Economic conditions have become so bad that Venezuelans are ransacking grocery stores — even though many are largely empty. A Venezuelan monitoring group, Observatory for Violence, says there are about 10 lootings per day around the country, with food riots sometimes turning deadly.

This is the inevitable effect of truly idiotic, grossly stupid, economic policies:

While Maduro has blamed the downturn on an "economic war" he claims is being waged against his government by the political opposition, the private sector and Washington, his critics have slammed the president for sticking to Chavez's socialist blueprint instead of embracing free-market reforms.

"Within 2½ years, Maduro has taken an unsustainable [economic] model and just ridden it right off a cliff," David Smilde, a senior fellow and Venezuela expert with the Washington Office on Latin America, previously told CBC News.
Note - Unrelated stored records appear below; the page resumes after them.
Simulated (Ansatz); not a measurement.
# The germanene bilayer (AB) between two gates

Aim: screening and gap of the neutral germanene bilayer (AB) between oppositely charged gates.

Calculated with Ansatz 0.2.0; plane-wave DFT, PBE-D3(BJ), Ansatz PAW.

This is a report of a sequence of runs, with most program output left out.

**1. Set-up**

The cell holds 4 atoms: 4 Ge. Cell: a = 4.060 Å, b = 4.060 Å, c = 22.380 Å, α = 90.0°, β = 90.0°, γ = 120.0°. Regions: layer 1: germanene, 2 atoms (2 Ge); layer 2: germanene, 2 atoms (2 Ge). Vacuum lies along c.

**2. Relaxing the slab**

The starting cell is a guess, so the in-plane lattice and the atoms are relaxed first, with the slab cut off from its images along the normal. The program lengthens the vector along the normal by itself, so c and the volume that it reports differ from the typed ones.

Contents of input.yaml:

It really isn't the oil price, it's not economic war on the socialist government, it's idiocy, pure and simple.

There's nothing wrong with the idea that perhaps the poor should have a fairer shake of the stick. Nothing at all wrong with putting some policies into place that ensure that either. But what does matter is which policies. A bit of tax and redistribution might slow the overall growth rate fractionally but so what? Entirely feasible that that's what the people want so why not? The Nordics do this social democracy and they're fine places to live - the tax rates are eyewatering but that seems to be what the Vikings want and that's what they get, good and hard.

There's not really anything wrong with socialism either. There's plenty of examples of communal ownership of productive resources in our own economies and those farmer co ops, credit unions and the like get along just fine. The thing we must have though are functioning markets and prices. Prices being the most important - they are not just random numbers we assign to this for grins and giggles. They are instead vital information about who wants what and who is prepared to produce what. The market clearing price being the one at which enough people can be prodded into producing for the people who want to consume. Have any other price than that market clearing price and you'll have either gluts or shortages.

What Chavez did, and Maduro has continued to do, is treat prices as just random numbers to be assigned to things. Thus the gross shortages of everything. Thus the queues and now thus the food riots. The lesson for us is that if we wish to make the poor better off then tax and redistribute is the only method that works. Market abolition doesn't.

Another way to put this is that we've got a spectrum of possibly useful economic models. That spectrum running the entire gamut from something like full on free market low tax and low benefit capitalism to full on free market high tax and high benefit capitalism. From, approximately, the economic model of Hong Kong through the Anglo Saxon variety of the UK and US to the social democracy of the Nordics. And that's it really, nothing else works. We can redistribute the results of the economy a little bit if that's what we want to do but going and messing with markets will, and I repeat will, produce disaster.